Can a freelancer take a holiday?

I just got back from a week away. It was lovely, thanks for asking.

But the week before I went away was not so lovely. I was pretty nervous about taking my first holiday as a freelancer.

I’m hoping to achieve a better work/life balance with this move and yet the idea of leaving the country for seven days left me feeling anxious.

What if I miss out on work opportunities because I’m out of the country?

What if I get work while I’m away and have to sit in doing that all day, rendering the whole trip pointless?

Is a holiday worth the money when you’re not getting paid annual leave? 

Who do I send this holiday request form to?

We decided to stay in Europe for our first trip with me in my new role. While I wasn’t intending to spend the week working, I felt that staying near enough in the same time zone would make it easier to keep an eye on things than if we’d headed to Australia. Cheaper flights, too.

We also opted to stay in AirBnb accommodation, where there would be reliable, free wi-fi in the event that I did need to do any work. And Husband gallantly volunteered to hold a space at the bar for me any time I did get held up working; he even said he’d drink my beer for me if it started getting warm – what a hero.

The week before we went away was manic. I desperately wanted to clear the decks before we left so I didn’t have anything hanging over me before we even took off. No one wants to be sat next to the person hammering away on a laptop on the plane. So, there were some early mornings that week; and some late nights; and some busy days. But it got done.

And I’m very pleased to report that I did not work for an entire week. I worried I would find it hard to switch off – I didn’t. I drank beer, saw waterfalls, climbed mountains (hills, really), and swam in a lake.

I kept an eye on my emails (hurrah for the abolishment of roaming charges!), answered anything that seemed like it needed a timely response and let all the rest wait.

In truth, only a very small proportion of emails need an immediate response, most people are pretty understanding, and there are very few commissions which need to be done RIGHT NOW.

In fact, the whole thing wasn’t really any different to when I was employed – I would check my emails once or twice on a week away even then just to make sure there wasn’t anything urgent (boss points to my editor who always discouraged anyone from doing this, even though I’m sure most of us did).

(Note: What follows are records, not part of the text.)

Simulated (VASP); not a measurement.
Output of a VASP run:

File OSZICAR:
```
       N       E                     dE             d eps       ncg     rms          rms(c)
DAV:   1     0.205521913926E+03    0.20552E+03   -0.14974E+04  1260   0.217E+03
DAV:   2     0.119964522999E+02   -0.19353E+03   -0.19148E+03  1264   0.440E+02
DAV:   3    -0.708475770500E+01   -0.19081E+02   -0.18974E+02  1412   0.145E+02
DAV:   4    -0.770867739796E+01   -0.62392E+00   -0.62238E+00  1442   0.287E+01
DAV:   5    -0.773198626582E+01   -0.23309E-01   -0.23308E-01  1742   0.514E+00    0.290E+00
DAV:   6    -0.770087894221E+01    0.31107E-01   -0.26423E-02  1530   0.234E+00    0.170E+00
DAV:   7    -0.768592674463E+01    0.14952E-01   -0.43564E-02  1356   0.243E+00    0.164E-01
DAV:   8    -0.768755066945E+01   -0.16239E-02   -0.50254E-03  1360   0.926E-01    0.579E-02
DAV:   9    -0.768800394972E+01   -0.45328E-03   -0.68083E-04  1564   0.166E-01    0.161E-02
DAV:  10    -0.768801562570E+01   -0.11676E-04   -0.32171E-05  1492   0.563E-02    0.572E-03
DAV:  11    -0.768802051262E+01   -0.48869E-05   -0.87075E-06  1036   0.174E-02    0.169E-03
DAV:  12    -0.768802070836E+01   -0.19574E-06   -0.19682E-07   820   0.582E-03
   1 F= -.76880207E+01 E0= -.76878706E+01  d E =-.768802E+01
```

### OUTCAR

For me, getting everything clear before I left the country was important, so I was happy to have a hard week before I left if it gave me a free week as a result. That, too, is no different to when I was employed.

That approach depends on the individual though; I know other people who are happier with a little and often approach and prefer to get up a do a few bits early each morning before the sunbathing commences.

I’m not sure if my method would work for longer than a week. At some point you’d have to either make a choice between out-of-office on and taking yourself fully out of the loop, or making the time to work.

But that’s a problem for another day. I guess the next step is to book a two-week getaway on the other side of the world and find out… no?